With millions of people wholly dependent upon the country’s natural resource base, the environment sector is at the very heart of Myanmar’s future. The international community – and particularly key development partners like the United States Agency for International Development, the United Nations, and the World Bank – has an unprecedented opportunity to support and build a Myanmar-led process for sustainable development of the country’s vast natural resources.
The role of civil society organizations in supporting this vision will be critical. For decades, national and international civil society organizations with an environmental focus have been among the strongest advocates for environmental conservation in the country and have a wealth of experience that should be capitalized upon. With the recent reforms, after decades of oppression they and other civil society groups are finding their voices, growing in influence, and finding receptive audiences within government.
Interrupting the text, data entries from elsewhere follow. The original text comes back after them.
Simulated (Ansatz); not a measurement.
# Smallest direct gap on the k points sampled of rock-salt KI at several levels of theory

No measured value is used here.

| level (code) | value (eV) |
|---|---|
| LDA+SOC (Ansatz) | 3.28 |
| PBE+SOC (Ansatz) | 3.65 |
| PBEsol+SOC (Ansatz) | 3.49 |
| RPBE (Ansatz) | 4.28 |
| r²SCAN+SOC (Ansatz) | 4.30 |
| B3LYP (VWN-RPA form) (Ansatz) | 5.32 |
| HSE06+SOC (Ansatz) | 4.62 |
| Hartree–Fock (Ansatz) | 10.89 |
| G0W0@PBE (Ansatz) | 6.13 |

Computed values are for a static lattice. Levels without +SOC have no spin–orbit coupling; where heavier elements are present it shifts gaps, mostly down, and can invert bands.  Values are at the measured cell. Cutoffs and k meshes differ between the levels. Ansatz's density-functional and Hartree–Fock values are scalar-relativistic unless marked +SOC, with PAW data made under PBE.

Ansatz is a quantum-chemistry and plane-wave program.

Of course, Thein Sein still has a long way to go in assuring citizens, investors, and international donors that the country is on the right track. but with the right development assistance, applied strategically, Myanmar has the chance to succeed in sustainable development where many of its Southeast Asian neighbors have failed. It could become a regional model for linking environmental sustainability and economic growth.
Perhaps, then, Thein Sein could become Southeast Asia’s first true “green president.” Far-fetched? Maybe. But who would have thought we would see Aung San Suu Kyi democratically elected to parliament and become the chair of a parliamentary committee to monitor and help implement the rule of law?